AA/WARC adspend report: industry analysis

26 Apr 2018 
AA/WARC adspend report: industry analysis

UK adspend grew 4.6% to reach £22.2bn in 2017, the eighth consecutive year of growth, according to the latest Advertising Association/WARC Expenditure Report. Here, media bosses from Starcom, Spark Foundry, Total Media and the7stars digest the findings.

Mark Holden, Starcom, Global Strategy Director

It’s a testament to the strength of the advertising industry, and to the value of advertising to growing businesses, that adspend continues to grow in the UK despite recent headwinds – the uncertainties of Brexit negotiations, a challenging high street retail climate and inflationary pressures on discretionary spending.

It is also a reflection on how the sector has evolved over the past decade. Driven principally, but not exclusively, by digital platforms, the barriers to entry for advertisers of all sizes and shapes has come down.

The combination of self-serve ad platforms, shared-risk advertising models for new advertisers, new solutions like AdSmart that bring traditionally expensive forms of advertising to niche or local brands, and the blurring of trade activation budgets into e-commerce advertising, has helped to open up the sector to new sources of revenue that have had the net effect of sustaining a healthy and vibrant sector in the UK.

John Antoniades, Managing Director, Global Business, Spark Foundry

The trend for yet another year of growth in advertising spend is set to continue. With consumers set to feel richer, following low unemployment, inflation heading towards 2% and interest rates looking increasingly likely to either stay put or increase by 0.25.

This growth will only be compounded if the advertising sector continues to strive for greater transparency and governance in the digital supply chain.

Celine Saturnino, Chief Commercial Officer, Total Media

These results reflect the ongoing trends both in consumer behaviour and advertiser trust. The pressure on the market to deliver more effective customer experiences in brand safe environments is reflected in the growth of less intrusive formats, such as in-feed and outstream, as well as by the rise of investment in digital newsbrands, which saw an increase of 19% in 2017.

With the approach of GDPR and existing trends towards buying programmatic direct, we expect to see further boost to the revenues of trusted environments such as these.

It’s great to see digital advertising revenue continue to be in rude health in light of some significant and persistent challenges within the digital ecosystem. This speaks to the ability of digital to continually deliver against performance metrics - particularly short term metrics which often become favourable during periods of marketing budget depreciation - and for investment to continually follow eyeballs with mobile growth leading the pack.”

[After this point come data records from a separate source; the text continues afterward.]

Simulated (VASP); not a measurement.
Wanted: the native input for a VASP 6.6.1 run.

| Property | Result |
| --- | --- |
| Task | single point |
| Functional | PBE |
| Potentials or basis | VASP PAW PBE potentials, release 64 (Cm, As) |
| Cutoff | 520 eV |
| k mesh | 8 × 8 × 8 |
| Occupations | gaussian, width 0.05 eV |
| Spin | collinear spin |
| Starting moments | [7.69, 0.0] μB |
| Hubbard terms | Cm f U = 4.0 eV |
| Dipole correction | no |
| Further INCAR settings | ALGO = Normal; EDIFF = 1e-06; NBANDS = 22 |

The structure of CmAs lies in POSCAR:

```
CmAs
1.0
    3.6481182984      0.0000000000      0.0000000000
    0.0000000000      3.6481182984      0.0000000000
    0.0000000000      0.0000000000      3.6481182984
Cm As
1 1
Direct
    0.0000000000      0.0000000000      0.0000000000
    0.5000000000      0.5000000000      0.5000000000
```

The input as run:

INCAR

Simon Harwood, Head of Strategy, the7stars

This record-breaking run of spend growth points to a remarkably robust and resilient UK ad industry.

After a relatively sluggish start to the year, the Q4 year-on-year growth is particularly eye-catching, with the astonishing 6.2% growth surpassing all forecasts and confirming that the Christmas ad season is the UK’s ‘Super Bowl’ point in the year.

Beyond TV’s recovery from an especially challenging first half of the year, the main story is one of continued digital growth driven by mobile, as ad pounds follow incremental media moments delivered into the hands of consumers.

However, it is also noteworthy to see how digital spend for news brands is offsetting some of the decline in print spend, and that the overall decline in news appears to be bottoming out as we look ahead to the next year’s forecast and beyond.

There are also some unsung heroes, with radio and cinema looking very strong into 2018, and OOH reporting ongoing steady growth.

Of course, these figures need to be viewed in the shadow of Brexit and in the context of powerful economic growth outside of the UK, where global or European marketing budgets are increasing. The weak pound may even be artificially pumping up relative UK ad investment from clients with multi-national budgets.